Paid Traffic – What You Should Know

5 Paid Traffic Sources Every Online Marketer Should Be Testing

Paid Traffic can be a really powerful tool for Marketers. EMarketer conducted a survey in 2017 and discovered that 42% of Small and Medium Scale consider Facebook and other Social ads as the most effective marketing method available to them. Even better than their websites or email lists.

Paid traffic is not just limited to Facebook, other sites or platforms exist as well. By definition, any service you pay for which drives leads or eyeballs to you is a paid traffic source.

Here are some of the well known paid traffic sources:

Display ads

i.e. those things on the side of the web page your that your ad blocker hides or erases.

Paid search

like Google AdWords or Bing Ads; sites that pop up at the top as suggestions when you type in a search query on your search engine.

Social media ads

The sponsored content that appears in your Instagram, Facebook or Twitter feeds or other placement areas, or before the YouTube video you clicked on
Paid discovery

or content promoted by networks such as Outbrain Amplify

Sponsored content

This is a type of content marketing that appears like an article on a website or even in a print mag i.e. it looks native to its publishing source but it’s a piece of content marketing for a brand.

Influencer marketing

This is where a social media influencer promotes your product, service or brand to their large audience amassed due to their fame or influence.

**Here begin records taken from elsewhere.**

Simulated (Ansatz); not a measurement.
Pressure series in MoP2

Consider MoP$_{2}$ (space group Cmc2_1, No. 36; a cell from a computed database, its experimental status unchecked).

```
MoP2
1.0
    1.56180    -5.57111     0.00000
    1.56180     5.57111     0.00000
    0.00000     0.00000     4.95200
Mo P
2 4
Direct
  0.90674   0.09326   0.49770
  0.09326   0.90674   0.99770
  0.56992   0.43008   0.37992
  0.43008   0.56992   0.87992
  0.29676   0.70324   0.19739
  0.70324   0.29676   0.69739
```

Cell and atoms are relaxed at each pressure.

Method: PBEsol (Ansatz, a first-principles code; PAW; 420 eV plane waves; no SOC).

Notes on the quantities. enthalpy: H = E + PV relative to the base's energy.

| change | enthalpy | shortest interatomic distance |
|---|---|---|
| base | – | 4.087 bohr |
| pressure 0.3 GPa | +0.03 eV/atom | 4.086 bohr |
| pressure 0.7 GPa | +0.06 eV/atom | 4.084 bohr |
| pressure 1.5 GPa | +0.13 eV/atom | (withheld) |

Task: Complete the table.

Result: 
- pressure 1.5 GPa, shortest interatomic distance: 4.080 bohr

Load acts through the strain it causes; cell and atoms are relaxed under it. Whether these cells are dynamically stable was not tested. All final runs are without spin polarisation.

There are many ways traffic can be paid for, depending on the type of marketing you’re buying. It could be by Pay Per Click (PPC), Pay Per View (PPV), Pay Per Acquisition (PPA), or a flat rate for each output. For instance, with a social media influencer, you typically purchase a certain number of posts.

Asides that, there are also some old-fashioned forms of display advertising. They allow you pay to keep your ad displayed for a certain duration of time.

That’s quite a number of options, and finding out which works for you could be time-consuming. Generally, it can be an inefficient use of your time. From experience, a mix of organic and paid traffic is usually the most effective way to grow a business.

However, the exact magic combination will then depend on your target audience. Regardless, when you’re testing paid traffic sources to decide which is best for your business, these are the five you should consider first for best results:

1. Google Adwords
2. Facebook Ads
3. Outbrain Amplify For Advertisers
4. LinkedIn Ads
5. Twitter Ads

1. Google Adwords

AdWords is one of the oldest paid traffic sources that still offers huge potential rewards. Though the cost per click may be relatively high. The basic idea is that you select keywords that you think your potential customers will search. After that, you then bid on putting your ad as one of the sponsored search results at the top of the search page. With ongoing developments in the online advertising world, Adwords has also gotten more sophisticated than before.

Now dynamic search ads can be used. This is a feature that customizes your ads based on the content on your website. That way, people can search without having to make adjustments to your list of keywords all the time. AdWords is a paid traffic source also offers marketers the ability to make bid adjustments by target users, device, by geographic area or demographic group. Also, retarget people who have visited or engaged with your website before.

You’ll have a higher chance of success the more specifically you can target your Adwords.

Figuring out exactly the little details and intricacies that work best for your brand takes experimentation. This is achieved through trial, so keep detailed records of which changes produced good results as you move along. Don’t forget to keep optimizing accordingly.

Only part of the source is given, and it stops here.